Film Review: ‘As the Palaces Burn’

★★★★☆

Metal’s reputation has tolerated the most unfounded social clichés. Hackneyed variations of ink-coated sweat-riddled aggressors lacking in any emotion other than sightless rage. However, an ongoing throng of documentaries – including Don Argott’s As the Palaces Burn (2014) – have sought to disassemble this prescribed pigeonholing by pinpointing metal’s compassionate core behind its hostile exterior. Joe Berlinger and Bruce Sinofsky’s grossly devout depiction of Metallica’s destructive relationship with alcohol and their own egos was equally as candid as it was heinously melodramatic in Some Kind of Monster (2004).

Story of Anvil (2004) was the perfect success story of one of metal’s biggest failures, Anvil, and their ambition to shed their comparisons with Spinal Tap. Then there was the deeply harrowing account of Pentagram’s Bobby Liebling in Last Days Here (2011). These films, along with countless other heavy rock stories, underscore the sensitivity and compassion ingrained in metal music and, more importantly, its artists. What Argott achieves in Lamb of God doc As the Palaces Burn exceeds that of other reports on the empowerment of metal. Instead, we observe one of the most heartfelt accounts of liberation through the eyes of the genre’s heaviest group.

As lead singer Randy Blythe openly recognises during shooting, As the Palaces Burn was not intended to strictly be about Lamb of God, but about the metal collective’s fervent, vehement fan base. Yet what begins as an archetypal homage to the band’s tribulations throughout their fifteen year career soon sees the camera fix solely on Blythe and his battle for exoneration during his arrest on manslaughter charges in the Czech Republic. Two years following the hapless death of Daniel Nosek, a Lamb of God fan, Blythe finds himself in the criminal crossfire. What follows is a step-by-step account of Blythe’s preparation for the trial in cognition with candid interviews with Lamb of God’s overwrought affiliates.

Whereas the heart and candour of similar comparable docudramas such as the aforementioned Some Kind of Monster is diluted by the immodesty of its subjects, Argott levels out the fanboy adoration with perennial sincerity. When not forging the sounds of hell, we witness Lamb of God in their most pensive and reflective of states. These are a group of fortysomethings half-broken by excessive touring and wheezing at the breakneck speed of an ever-changing music industry, all the while combating with criminal accusations against Blythe (which make for many of the film’s most emotionally shattering scenes).

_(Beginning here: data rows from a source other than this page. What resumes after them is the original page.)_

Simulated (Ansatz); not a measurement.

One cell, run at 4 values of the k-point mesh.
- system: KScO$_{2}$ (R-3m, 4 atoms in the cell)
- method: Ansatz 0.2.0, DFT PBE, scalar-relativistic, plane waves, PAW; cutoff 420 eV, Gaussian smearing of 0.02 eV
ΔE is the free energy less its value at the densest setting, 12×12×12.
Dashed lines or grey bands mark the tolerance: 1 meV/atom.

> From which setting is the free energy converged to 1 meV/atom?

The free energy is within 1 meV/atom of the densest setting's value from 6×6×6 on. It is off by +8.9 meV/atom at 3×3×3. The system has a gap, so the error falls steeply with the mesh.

Beautifully soundtracked by Lamb of God guitarist and composer Mark Morton, As the Palaces Burn’s sleepy score is yet another illustration that this is by no means just a documentary about metal music. Nor is it exclusively about Lamb of God themselves. Instead, it’s a display of companionship and commitment towards Blythe’s freedom, his band’s legacy, their followers and the importance of music in people’s lives. Metal music may remain a stigmatised subculture, but As the Palaces Burn proves that there’s more tender humanity coursing through its artists and supporters than what the stereotypes imply.